One key experience of the lived body is the function
of breathing. ‘Breath 1’, a colour video
installation, presents the midrift of the torso in
its continuous rising and falling breaths. Flattened
on a digital screen, this is a shifting form, an expanse
of pink flesh fringed above with a narrow finger of
white space. The undulating line separating fields
of colour, two smoothed ridges at the base of the
rib cage, is our only register of movement. And it
is a steady movement, yet the isolation of the body
section within the frame gives little indication of
whether it takes place in real time or at a slowed
pace. Whether shallow breaths made deep, or deep breaths
deepened, the breath, once imaged, allows a contemplation
of gentle repetition in its most silent form....

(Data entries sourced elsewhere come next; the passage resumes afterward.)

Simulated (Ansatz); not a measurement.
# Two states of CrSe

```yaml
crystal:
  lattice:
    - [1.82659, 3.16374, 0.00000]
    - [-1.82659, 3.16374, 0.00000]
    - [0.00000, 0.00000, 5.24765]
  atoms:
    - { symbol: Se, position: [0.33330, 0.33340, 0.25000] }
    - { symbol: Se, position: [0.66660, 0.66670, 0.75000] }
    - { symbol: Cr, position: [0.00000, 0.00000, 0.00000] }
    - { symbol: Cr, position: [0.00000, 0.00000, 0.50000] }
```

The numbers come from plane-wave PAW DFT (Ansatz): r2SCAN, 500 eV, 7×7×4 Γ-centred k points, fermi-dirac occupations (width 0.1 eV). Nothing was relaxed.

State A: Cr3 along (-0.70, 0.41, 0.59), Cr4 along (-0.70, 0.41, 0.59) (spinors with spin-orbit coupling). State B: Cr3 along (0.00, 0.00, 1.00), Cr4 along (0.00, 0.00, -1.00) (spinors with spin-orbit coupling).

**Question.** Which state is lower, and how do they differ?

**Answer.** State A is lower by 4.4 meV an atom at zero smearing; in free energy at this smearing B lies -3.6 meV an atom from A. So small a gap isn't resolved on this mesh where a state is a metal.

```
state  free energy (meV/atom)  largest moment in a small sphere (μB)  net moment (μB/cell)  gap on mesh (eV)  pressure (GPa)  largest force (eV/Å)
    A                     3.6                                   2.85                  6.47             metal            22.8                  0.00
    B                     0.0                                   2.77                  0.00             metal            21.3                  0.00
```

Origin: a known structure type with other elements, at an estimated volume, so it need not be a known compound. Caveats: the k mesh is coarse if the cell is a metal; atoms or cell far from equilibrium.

Surveying the breadth of her works dealing with the
body, there is a great deal that may be said about
how the body might bear out particular shades of meaning
for the artist. The body as it is known and used in
her works clearly betrays what (in my view) is a rightful
conviction in its very centrality as the locus of
experience....
...Her descriptions of the body in its world –
demonstrated, for instance, through the sketching
of bodily movement in space – play out the famous
declaration of Edmund Husserl to ‘return to
things themselves’.
In a significant sense, the open-endedness of her
visual sequences, such as ‘Breath 1’,
allows Sonia to have opted for an alternative to the
“derivative sign-language” that too easily
structures ‘figurative’ works. It is as
if by isolating the moving rib cage,...we escape the
need to use visual devices that suggest body, and
instead go directly to the body itself.